Assignment inconsistent with course video: Frequencies for unique words or not?

Hello,

During the course video on calculating feature vectors for each tweet, it is mentioned that the second feature is “sum of the positive frequencies for every unique word on tweet m”. And in the example provided in the course video as shown below, does that as expected.
course_video

However, in the assignment, calculating the features for only unique words fails some of the tests and does not provide expected results. This is what I expected to work:

expected

But using the np.unique method to get the unique tokens of a processed tweet for which to calculate features will not work and it will fail the tests. However, if I remove the np.unique() method it will work. This does not follow the course video though because we will be taking into account duplicated tokens when calculating features.

Thank you for your help!

Hi @Yoones_Vaezi1

Very good observation :+1:

The assignment is consistent of weighing duplicate words:

great -> 0.516065
great great -> 0.532096
great great great -> 0.548062
great great great great -> 0.563929

The lecture video talks about feature extraction - building freqs dictionary (which should not have counted duplicate words)

Yes I saw how counting in duplicates makes a difference in amount of probability for different number of the word “great”, and it makes sense. It is just in conflict with what the course videos are presenting which consider duplicates only during frequency dictionary building and not during feature vector building for each tweet.

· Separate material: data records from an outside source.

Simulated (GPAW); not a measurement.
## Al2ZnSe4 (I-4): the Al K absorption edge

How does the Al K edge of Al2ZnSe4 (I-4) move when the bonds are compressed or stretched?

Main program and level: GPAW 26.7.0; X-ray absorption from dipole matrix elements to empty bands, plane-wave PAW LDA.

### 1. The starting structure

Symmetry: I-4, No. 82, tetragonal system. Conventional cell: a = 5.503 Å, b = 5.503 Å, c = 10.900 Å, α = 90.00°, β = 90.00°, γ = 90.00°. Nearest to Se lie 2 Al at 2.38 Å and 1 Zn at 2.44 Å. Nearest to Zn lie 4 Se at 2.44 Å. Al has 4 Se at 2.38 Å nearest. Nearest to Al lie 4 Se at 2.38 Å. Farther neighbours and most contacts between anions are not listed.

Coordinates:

I think I agree with you :slight_smile:
The point should have been stated more explicitly in the assignment - that the prediction of being positive or negative depends on feature vector which counts-in duplicate words - which is different from the lecture videos.

And also the freqs dictionary was not build using only unique words (at least from the code snippet in the notebook):

for y,tweet in zip(ys, tweets):
        for word in process_tweet(tweet):
            pair = (word, y)
            if pair in freqs:
                freqs[pair] += 1
            else:
                freqs[pair] = 1

So my previous point:

is not true.

All in all I think the freqs dictionary should have been built the way it is now - counting-in the duplicate words.

But the feature extraction should have probably been consistent with the lecture video - your solution - not counting-in duplicate words.

Anyways, it’s friday, holidays are coming, my head is spinning :smiley: but I think you are right :+1:

p.s. maybe @Elemento would correct me on this?

Hey @arvyzukai and @Yoones_Vaezi1,

You both are correct regarding this. Let me create an issue, either to add a small note to the assignment regarding this, or perhaps change the way extract_features should be implemented, so that it is consistent with the lecture video.

Cheers,
Elemento

1 Like